Some political opportunists in Ohio are seizing on the problems of U.S. Rep. James A. Traficant Jr. to call for the cannibalization of the congressional district he serves.
The Columbus Dispatch, for instance, ran an editorial headlined: "Downsize Traficant; Ohio is losing a House seat; let it be his."
We'd say that depends on what the meaning of "his" is.
To be sure, Traficant was elected to represent the 17th Congressional District of Ohio. The extent to which he is representing his district today is a matter for debate, but more on that later.
But having been elected from the 17th District does not make it "his," anymore than having been elected as a Democrat necessarily makes him a Democrat. (More on that later, too.)
The stakeholders: The 17th Congressional District, comprising Mahoning, Trumbull and Columbiana counties, does not belong to Traficant. It belongs to the people of this district. And there-in lies the flaw in the Dispatch's logic.
When it says "The Ohio congressman most deserving of a career change is Youngstown Democrat James A. Traficant Jr., who was indicted on 10 charges ..." the newspaper is probably speaking the truth. But whether Traficant has to change careers will be decided by a federal judge and jury in Cleveland soon enough. It shouldn't be decided by gerrymandering politicians or holier-than-thou editorialists in Columbus.
The 17th District has a geographic and economic identity that is far more important than the individual who happens to be representing it at any given time. The Mahoning Valley, and the problems that face the Valley, as well as the potential solutions for its problems, are best addressed by one representative.
Who gets hurt? Pulling Mahoning County out of the district so that it could be represented by a politician from Canton or Akron would not teach Traficant a lesson. It would deprive the 17th District of its identity and its residents of any chance of true representation.
These days, the 17th District is getting sub-par representation. Traficant is operating under a cloud. The likelihood of his bringing new money to the Valley any time soon is slim. House Minority Leader Richard A. Gephardt, D-Mo., says Traficant is an independent, not a Democrat. House Majority Leader Dick Armey, R-Texas, says this isn't time for Traficant to declare himself a Republican.
He is a man without a party, a congressman without a committee and a politician who just last week saw officials of his strongest constituency, organized labor, call for him to resign.
None of this bodes well for Traficant. But whatever his sins may be -- and there is reason to believe they are considerable -- that is no reason for people in Columbus who have the responsibility for redistricting the state of Ohio based on 2000 census figures to target the Mahoning Valley and the 17th District.
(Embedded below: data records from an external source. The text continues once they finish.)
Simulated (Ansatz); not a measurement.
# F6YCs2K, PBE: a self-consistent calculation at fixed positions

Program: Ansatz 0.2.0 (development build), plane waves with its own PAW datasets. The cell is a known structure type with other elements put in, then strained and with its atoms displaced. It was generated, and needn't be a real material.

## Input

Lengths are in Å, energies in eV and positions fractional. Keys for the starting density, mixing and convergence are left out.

Setting precedent: Traficant is not the first Ohio congressman to be indicted, and if he is found guilty, he won't be the first to be convicted. We don't recall the legal troubles of any other representative being used as an excuse to disenfranchise his or her constituents. There's no reason to set a precedent with the Mahoning Valley.
There are many ways to redistrict Ohio to eliminate a district without chopping up the 17th District, which has boundaries that make geographic and political sense. The district should get the respect it -- if not its present representative -- deserves.